The oblique projection matrix on $\text{range}(X)$ orthogonal to $\text{range}(Y)$ is given by $P = X (Y^\top X)^\dagger Y^\top$.
Prove that the above definition is right, i.e. it holds that $Xw^\star = Py$ where $w^\star = \text{argmin}_{w: (Xw - y)^\top Y = 0} \|Xw - y\|_2$.
Edit: originally, the formula above erroneously had a min instead of an argmin.
I do recognize this has the feel of very standard material, but for some reason I can't find it. It's OK if you could just name a reference. I don't know if this makes a huge difference, but I need the case where the matrix $Y^\top X$ need not be invertible (hence the pseudo-inverse).
Ok, I do accept that calling the matrix $P$ an oblique projection requires that $\text{range}(X)$ and $\text{range}(Y)^\perp$ are complementary subspaces. Even given this, $Y^\top X$ may still not be invertible (consider $X=Y$ and $X$ has linearly dependent columns).
Also, if we forget the geometry, it is still a legitimate question to ask, in terms of pure algebra, if $Xw^\star = Py$ for the given definition of $w^\star$, for any matrices $X$, $Y$.
I am interested in this case because the question comes from an application where the matrices involved are estimated from samples and the task is to show that even when the inverse doesn't exist, the formula $X (Y^\top X)^\dagger Y^\top$ still solves the optimization as mentioned above.
I have realized that the optimization given above may not be the obvious way to ask the question - the solution $X w^\star$ is already defined by just the fact that $(Xw^\star - y)^\top Y$ has to vanish, even without any optimization.
Now, I'm trying to prove the following things suggested by Marc van Leeuwen below.

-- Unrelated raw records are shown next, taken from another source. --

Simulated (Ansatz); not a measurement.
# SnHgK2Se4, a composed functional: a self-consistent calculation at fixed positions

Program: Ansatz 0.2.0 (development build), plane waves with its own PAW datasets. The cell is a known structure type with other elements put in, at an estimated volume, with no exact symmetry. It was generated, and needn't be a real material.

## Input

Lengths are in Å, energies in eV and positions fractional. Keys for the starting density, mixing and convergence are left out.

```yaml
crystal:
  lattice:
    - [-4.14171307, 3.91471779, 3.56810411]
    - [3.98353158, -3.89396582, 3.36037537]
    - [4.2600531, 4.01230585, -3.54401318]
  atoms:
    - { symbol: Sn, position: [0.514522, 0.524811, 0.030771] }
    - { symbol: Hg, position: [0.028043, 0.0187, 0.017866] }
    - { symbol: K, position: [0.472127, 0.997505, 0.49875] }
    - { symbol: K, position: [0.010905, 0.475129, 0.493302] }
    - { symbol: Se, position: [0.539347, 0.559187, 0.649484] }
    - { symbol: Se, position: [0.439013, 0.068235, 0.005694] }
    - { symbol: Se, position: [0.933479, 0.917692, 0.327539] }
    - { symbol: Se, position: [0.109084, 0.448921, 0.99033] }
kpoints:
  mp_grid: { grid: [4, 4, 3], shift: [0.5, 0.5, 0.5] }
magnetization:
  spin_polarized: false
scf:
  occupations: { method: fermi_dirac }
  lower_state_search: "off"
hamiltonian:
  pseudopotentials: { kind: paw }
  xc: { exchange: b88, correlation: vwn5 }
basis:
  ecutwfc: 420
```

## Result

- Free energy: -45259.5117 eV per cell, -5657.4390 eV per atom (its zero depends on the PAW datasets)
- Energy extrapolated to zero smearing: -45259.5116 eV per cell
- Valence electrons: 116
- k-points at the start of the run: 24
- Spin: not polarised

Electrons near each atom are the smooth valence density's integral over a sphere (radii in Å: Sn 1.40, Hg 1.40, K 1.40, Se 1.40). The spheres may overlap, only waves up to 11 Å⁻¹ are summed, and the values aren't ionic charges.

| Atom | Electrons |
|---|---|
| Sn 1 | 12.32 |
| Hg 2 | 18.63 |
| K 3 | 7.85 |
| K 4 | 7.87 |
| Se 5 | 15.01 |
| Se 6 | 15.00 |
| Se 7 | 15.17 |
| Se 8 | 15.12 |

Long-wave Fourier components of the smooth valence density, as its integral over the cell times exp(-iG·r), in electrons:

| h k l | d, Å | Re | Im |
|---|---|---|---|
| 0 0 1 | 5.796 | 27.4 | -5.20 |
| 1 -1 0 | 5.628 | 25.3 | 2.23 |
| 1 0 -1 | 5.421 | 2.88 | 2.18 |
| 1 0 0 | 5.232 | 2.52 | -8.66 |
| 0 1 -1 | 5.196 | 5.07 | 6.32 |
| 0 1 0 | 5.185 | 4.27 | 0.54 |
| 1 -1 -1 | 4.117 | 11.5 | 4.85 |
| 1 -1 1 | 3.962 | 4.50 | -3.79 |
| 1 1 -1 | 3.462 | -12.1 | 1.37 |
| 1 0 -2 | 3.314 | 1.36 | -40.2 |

- $Pw = w$ for $w \in \text{range}(X)$. This is equivalent to saying $\forall b. PXb = Xb$, or $X(Y^\top X)^\dagger (X^\top Y) = X$. But where do I go from here? I can't just cancel the terms because $(Y^\top X)^\dagger (X^\top Y)$ isn't necessarily the identity.
- $Pw=0$ for $w \perp \text{range}(Y)$. This is obvious since $Y^\top w = 0$.
Also, I don't see how 1 and 2 should imply the result.